The Low Trust Founder May Hit a Wall

The Low Trust Founder May Hit a Wall

One of the most terrifying realizations founders have at some point in the early years is how little they know about the more advanced aspects of scaling consumer brands.

It could be a volley of SPINS jargon thrown at them.

Or a broker’s counter-intuitive suggestion about which accounts to pursue next.

Or vetting and partnering with co-mans to obtain the best product quality outcomes.

These are complex subspecialists in operations, sourcing, and analytics. Even if you’ve run a company before in another industry, CPG has an exceedingly complicated administrative profile as a physical products industry vertical. 

You can learn it, but why try to learn all this yourself? I mean…why do that?

At some point, you have to trust other folks to guide you on specific topics. You can also dedicate time to upskilling yourself in topics that suit you or that you find intrinsically attractive to study.

But occasionally I encounter a low-trust founder who just has to be the expert on everything in their company because it is their company. 
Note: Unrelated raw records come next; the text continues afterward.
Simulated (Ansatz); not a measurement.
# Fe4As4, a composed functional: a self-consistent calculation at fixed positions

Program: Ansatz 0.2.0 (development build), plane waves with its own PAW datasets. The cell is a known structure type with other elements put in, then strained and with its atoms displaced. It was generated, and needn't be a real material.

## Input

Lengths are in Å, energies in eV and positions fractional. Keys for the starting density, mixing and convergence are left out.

You need to be the intermediate knower of all significant topics, not the expert on everything. Expertise has to distribute itself across people who founded and did not found the company. There’s no other way to sustain rapid growth, make it to scale, and keep growing.

Oh, it’s possible, you might get to eight figures being a low-trust know-it-all with a revolving door of leadership…but at some point, people will learn through their networks that “no one can work for that guy.” I know people like this. 

Having a coach observe recordings of meetings is a brilliant way to gain perspective on your overall level of trust. Get on this early if you are growing fast.